Members of the military have to remember and live by the Armed Forces Code of Conduct. There are six articles and its primary purpose is to help its members to be resilient. And resiliency doesn’t mean that you can’t lose, just that you won’t give up while you still can or should keep going.

Here’s article 1:

I am an American fighting in the forces which guard my country and our way of life. I am prepared to give my life in their defense.

The next time you see a veteran or an active service member, remember that for them this is their guiding principle—their absolute—their power to be resilient, if you will. Without this high standard, it would be very difficult for men and women in the military to be resilient. And there is no shortage of remarkable examples of service members being resilient in horrific conditions while fighting against terrible odds. If there are experts in resiliency, it’s the brave men and women of our Armed Forces.

1.  Right and Wrong:
You can’t teach a person how to be resilient without defining what is right and what is wrong. The more solid the person’s guiding principles and absolutes, the stronger their resiliency. And yes, there are absolutes such as it is absolutely always wrong to murder an innocent person. A person’s ability to summon resiliency in the time of hardships and to be successful is really a question of the depth of their morality or beliefs.

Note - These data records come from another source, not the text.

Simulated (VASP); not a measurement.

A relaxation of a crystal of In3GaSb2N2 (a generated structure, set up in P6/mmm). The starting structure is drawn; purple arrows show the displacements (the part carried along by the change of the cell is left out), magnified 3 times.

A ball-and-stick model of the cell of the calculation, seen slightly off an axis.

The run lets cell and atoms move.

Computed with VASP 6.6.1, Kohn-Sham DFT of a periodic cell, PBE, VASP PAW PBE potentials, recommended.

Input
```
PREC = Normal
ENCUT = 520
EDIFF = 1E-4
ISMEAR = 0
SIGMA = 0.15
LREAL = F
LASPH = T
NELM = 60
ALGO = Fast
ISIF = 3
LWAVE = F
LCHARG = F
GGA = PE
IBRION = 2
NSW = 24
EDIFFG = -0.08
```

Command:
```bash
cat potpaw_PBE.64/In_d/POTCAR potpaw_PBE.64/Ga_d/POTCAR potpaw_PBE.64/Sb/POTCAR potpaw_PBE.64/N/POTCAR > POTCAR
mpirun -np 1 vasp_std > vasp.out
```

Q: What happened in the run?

Like in the military, if you want to strengthen a person’s ability to be resilient then you have to strengthen their depth of character. The military focuses on training their people to know what is right and wrong and we should do the same for our kids.

If we do, we will not only make them better people but by default more resilient.

2.  Killing Resiliency:
You can’t teach resiliency while pointing the finger at someone else and claiming that they have some unfair advantage. Being a victim means you’ve lost control. Being resilient means regaining or taking back control, in spite of the hardships facing you. You can’t live in both worlds. They’re incompatible.

Resiliency is directly related to the interior strength of the person. If you want to kill the resiliency of a student, tell them that they are a victim.

3. Find Purpose:
The most resilient people are those who know who they are and have found their purpose in life. You can’t teach a kid to be resilient while framing them to be something they are not. Or worse, trying to make them into something they do not want to be. If a person doesn’t believe in what they’re doing, it’s really tough to be resilient.

Everybody has a purpose in life. Help your students to find their purpose in life—not your purpose or what you think it should be—but their purpose. As long as it is lawful and directed towards some worthy good, let them be who they want to be.

Service members are incredibly resilient because they know exactly who they are and their mission in uniform which therefore defines their purpose in life.

Last thing about resiliency.

This character trait is critical and needs to be developed and encouraged in our kids. Like most virtues, the good it produces is not limited to just one aspect of a person’s life. Improving a student’s resiliency will not only better their own life, but it will also help them to be better people as well as better family members, friends, and students.

Proven best practices and research based data is always preferred when searching for answers. In the world, there is no organization that exemplifies true resiliency like our Armed Forces and they have plenty of best practices with endless data to prove it. If you’re looking for solutions and ideas, you’ll find no shortage of examples in our Armed Forces.

Today we thank all past veterans and current military service members for their sacrifices and devotion to duty. Thank you!

Author: Don Shomette

Don Shomette is a trainer, speaker, consultant, and owner of People are the Prize, a violence prevention company that helps people to prevent and survive a school attack. He has spent a lifetime working with police officers and principals and is consistently evaluated by those who attend his trainings as one of the best instructors ever. Don challenges, entertains, and helps school personnel to think of preventing violence in a new and positive way.

2 thoughts on “Learning From Our Veterans

  1. Thank you for a great explanation of resiliency. More importantly, thank you very much for your service in the Marine Corps. May God bless our country and every one of service personnel, past and present.